During her years at UCI, undergraduate Diana Jou has examined issues of race, gender and class while pursuing degrees in studio art and Asian American studies, and while editing the alternative magazine she started called Jaded. While she’s learned to look at the world with a critical eye, Jou herself isn’t jaded.

It’s not cynicism but idealism – and a desire to improve others’ lives – that’s behind everything she does.

“Everything I do is interconnected,” she says. “It’s helped me process information and ask certain questions.”

Because of her commitment to human rights and minority issues, Jou was one of 57 college students nationwide selected to the Humanity in Action summer fellowship program. After graduating in June, she will spend five weeks studying rights issues in New York, then spend three months in Berlin as an intern at a nonprofit that works with African migrants on HIV prevention and education.

“When I heard about Humanity in Action I thought, ‘This program is made for me,’” Jou says. “A lot of my education and interests lie in working with minorities, and understanding minority politics.”

Those interests led her to start Jaded, the edgy biquarterly publication geared to the Asian Pacific Islander community, her sophomore year. The magazine’s last issue comes out May 24. It’s folding because she and many of the staffers are graduating, and their successors want to start new publications.

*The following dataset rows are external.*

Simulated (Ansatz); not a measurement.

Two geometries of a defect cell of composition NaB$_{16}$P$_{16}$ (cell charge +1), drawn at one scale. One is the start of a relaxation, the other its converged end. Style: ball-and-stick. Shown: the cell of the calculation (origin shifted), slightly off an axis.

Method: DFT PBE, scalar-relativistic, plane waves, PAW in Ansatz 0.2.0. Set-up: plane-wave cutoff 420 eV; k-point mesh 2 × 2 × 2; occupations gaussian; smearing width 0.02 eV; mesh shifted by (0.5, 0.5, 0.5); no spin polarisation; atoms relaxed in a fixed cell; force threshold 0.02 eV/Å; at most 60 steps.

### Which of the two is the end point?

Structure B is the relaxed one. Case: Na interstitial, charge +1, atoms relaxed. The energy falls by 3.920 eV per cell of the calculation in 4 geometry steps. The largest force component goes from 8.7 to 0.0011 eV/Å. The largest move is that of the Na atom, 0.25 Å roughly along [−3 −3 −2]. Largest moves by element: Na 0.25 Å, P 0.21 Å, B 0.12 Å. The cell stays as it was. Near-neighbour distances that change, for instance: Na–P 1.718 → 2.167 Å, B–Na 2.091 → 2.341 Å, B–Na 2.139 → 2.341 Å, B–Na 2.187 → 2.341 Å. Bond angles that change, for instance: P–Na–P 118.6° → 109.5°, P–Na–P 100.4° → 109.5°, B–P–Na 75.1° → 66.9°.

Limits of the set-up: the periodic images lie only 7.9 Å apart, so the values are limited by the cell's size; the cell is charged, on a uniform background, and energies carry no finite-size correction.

Jaded is an ironic title. People think, ‘Oh, college students are so jaded.’ We’re trying to show them we care,” she says. Past issues have featured articles on the exploitation of low-wage workers in Orange County, and the economic and ecological costs of out-of-control consumerism.

Jou, who has focused primarily on photography for her art degree, also is challenging stereotypes through a project she presented at the recent Undergraduate Research Symposium. She worked with six Muslim women students on photography books about “issues that touch their lives.”

Her commitment to minority rights “comes from a lot of different places.”

“It’s partly a personal awareness of my identity and how it relates to my surroundings,” says Jou, who was co-chair of the Asian Pacific Student Association last year and currently works at the Cross-Cultural Center.

After the HIA program, she will probably return to the U.S. to attend graduate school – but she hasn’t decided on a career.

“I’ll follow my interests, and do what I can to help people,” she says.